Stop Sacrificing Yourself: Our Creative Lives and Mini-Deaths.
I just need a little more money and I’ll make the time to write more.
I just need to make some headway on this project at work, and then I’ll have time for me.
Sound familiar?
Stop the excuses. You’re sacrificing yourself.
I get it. Oh man, do I get it. But I don’t speak about this from a place of having achieved freedom from sacrifice. I am sharing this from a place having fallen down and fallen into the rabbit hole of not putting myself first and letting my creativity, and therefore my happiness suffer because of that. I’ve fallen again, and again, and again. But I’ve gotten back up and re-corrected my trajectory again, and again, and again.
I have put money and time and external responsibilities first and ignored the creative sparks inside. The creative spark is the creative life. And putting it on the back burner is a mini-death. For me it’s writing. My reality check was this: if it’s important, you’ll make time for it.
Over the weekend, I listened to what is quite possibly the best podcast I’ve ever heard: Brené Brown and Elizabeth Gilbert talking about creativity, life, shame, vulnerability and all things human.
These two creative goddesses brings up several points of discussion about our creative lives and mini-deaths.
If you jump and leap, will you stick the landing? ~ Brené Brown
When you get to the place where standing on the edge is more painful than risking failure, you need to leap. ~ Brené Brown
I’m still stuck in this limbo between duty and the desires of my heart. But that’s reasonable and justified. Being aware of the beauty that exists, and witnessing which direction we gravitate toward is actually more beautiful than jumping fully into snubbing our creativity or fully into jumping into creativity without a cushion to catch us if we fail. It’s beautiful because we’re witnessing gravitation toward the desires of our heart in action.

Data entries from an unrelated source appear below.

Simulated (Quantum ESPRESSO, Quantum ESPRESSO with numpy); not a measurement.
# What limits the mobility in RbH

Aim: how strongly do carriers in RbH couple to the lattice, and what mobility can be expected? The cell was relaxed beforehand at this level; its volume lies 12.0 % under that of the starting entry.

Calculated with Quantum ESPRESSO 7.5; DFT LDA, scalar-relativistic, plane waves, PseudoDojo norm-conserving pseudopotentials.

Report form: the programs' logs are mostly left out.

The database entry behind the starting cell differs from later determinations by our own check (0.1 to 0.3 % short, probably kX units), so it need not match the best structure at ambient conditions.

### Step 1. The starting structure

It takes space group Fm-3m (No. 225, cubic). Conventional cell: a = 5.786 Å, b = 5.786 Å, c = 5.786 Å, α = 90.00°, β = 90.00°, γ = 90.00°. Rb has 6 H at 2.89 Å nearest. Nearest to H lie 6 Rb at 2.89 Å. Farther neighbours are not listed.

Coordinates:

We’re at any point just tiptoeing in one direction or the other.
There’s a tipping point that sends us to either extreme if we leap, make a decision and firmly believe our decision is the be-all and end-all, but I do believe we can reach a balance. And it’s a balance where we’re not sending our creativity to the point of mini-death.
This idea that we can’t be creative until we’ve achieved x, y, or z is born out of a scarcity mentality.
This mentality does have credence to it. We live in a time where rent has to be paid, food purchased and bills paid like clockwork. We have expenses like cellphones, health insurance and internet, which we can’t go without. We are in this way tethered to a number we feel we “need” in order to meet status quo. It’s comfortable. Or at least it’s reassurance that we’re earning our comfort and working toward it. It’s cozy. It’s dark, cool and predictable–the grind of doing what we need to to get a paycheck. It’s safe. And it works.
But there’s one question to ask yourself if you’ve been feeling like you’re meant for something greater. And it’s what Brené Brown brings up in the podcast. Would you rather stay teetering on the edge and stuck in a job that’s “working” to put food on your table or would you rather leap, hope the net appears and risk failure in jumping toward what your heart sings out for.
The answer is not likely to be exclusively one or the other, because we have that inkling of curiosity to pursue creativity while still taking care for safety and security. Pursue it, make friends with it, get to know what it is that makes your heart sing out. It doesn’t happen though if you don’t carve out the space and time in your day for it. And it might be five minutes of your day or it may be an hour. Don’t be hard on yourself for not following through, but be aware. Creativity doesn’t have to be art. It can be whatever creative act of your day that feeds all parts of you–mind, body, spirit. It needs to be nurtured, fed, and paid a visit on occasion. Because if you don’t, inspiration will leave to find another home, as Elizabeth Gilbert says.